As some of you know, even if you have not been reading my blog, Tricia and I have the role of forerunners or pioneers in launching imagine/northampton. Of the 5 families on the Launch Team, all from Connecticut, we moved to Northampton first. As it turns out, we are still the only ones living here from the team.
The reasons are simple: selling homes in this market, and, for some, finding work. The home selling issue seems the most stubborn so far. Given the state of the market and the time of year, it has been a pretty exasperating situation.
Although Tricia and I harness the mules and make the trek to Simsbury most Sundays to hang out with the team for prayer and conversation, and they do the same on Monday nights for the LT world summit, I have been experiencing this weird “interrupt.” I know it happens naturally when people live apart, have different cultural experience, but it feels very frustrating to me nonetheless.
To give you some background: Northampton is not Simsbury. The difference between the two is marked, especially in terms of cultural attitudes, expectations and behaviors. I see things in Northampton I never saw in Simsbury. Northampton is educated, arty, fiercely-liberal, overtly political, proudly diverse, independent, even peculiar at times. Simsbury is educated, traditional suburbia, staid, conservative, family-focused and respectable, not particularly peculiar.
So as I think about it, this weird interrupt turns out to be how different the weekly experience feels for Tricia and me here, and the rest of the team there. Obviously, there are some similarities, but it feels often like we live in another country from them. So when I try to describe what we are experiencing, I feel frustrated, not because they can’t get it – these are bright, savvy people – they do get much of it. But because they are not experiencing daily how different Northampton is, it feels something gets lost in translation. It’s sort of like: “You really have to be up here to fully grasp what I am talking about.” Being up here is just that different and hard, at least for me, to translate.
I realize that slowly I am being changed by what I am living. I am loosening up in all sorts of ways. I am getting used to being among people who are cut from another cloth, counter-cultural, even radical in how they come at life -- people who before made me uncomfortable just being around because I was immersed in the suburbs near the “Insurance Capitol of the World.” I am learning a new language culturally, and having my assumptions rattled around a bit. What I say and how I say it is changing too.

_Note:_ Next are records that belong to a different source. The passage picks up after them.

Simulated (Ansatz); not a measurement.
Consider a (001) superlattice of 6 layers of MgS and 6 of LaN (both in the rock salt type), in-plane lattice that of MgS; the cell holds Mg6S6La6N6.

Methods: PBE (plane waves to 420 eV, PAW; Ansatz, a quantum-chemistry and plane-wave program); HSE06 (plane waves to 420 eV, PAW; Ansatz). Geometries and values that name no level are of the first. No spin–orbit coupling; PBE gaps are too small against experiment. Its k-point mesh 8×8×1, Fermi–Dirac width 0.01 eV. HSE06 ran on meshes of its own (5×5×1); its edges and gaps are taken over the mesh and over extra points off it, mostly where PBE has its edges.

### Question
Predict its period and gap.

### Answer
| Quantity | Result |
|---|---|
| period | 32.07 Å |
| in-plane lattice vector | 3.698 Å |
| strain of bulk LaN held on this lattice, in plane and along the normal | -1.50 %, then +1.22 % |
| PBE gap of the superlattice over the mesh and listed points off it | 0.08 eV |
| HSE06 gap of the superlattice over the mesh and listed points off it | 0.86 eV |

For me, Northampton culture, before the astounding explosion of technology, feels much like who I was in the 60’s in New Mexico, and the early 70’s in Boston. There is a part of me still most at home in that creative cultural territory. Maybe it’s the jazzer and improviser part of my personality.
I know its my issue, but my weird interrupt with the team remains unsettling for me. I want them all up here soon so we can share in a common experience. I know they will be changed in their own ways when they finally live here. I look forward to walking that with them. Until then, some of the weird interrupt will linger, I suspect causing me to keep looking for ways to bring them into the world we now inhabit.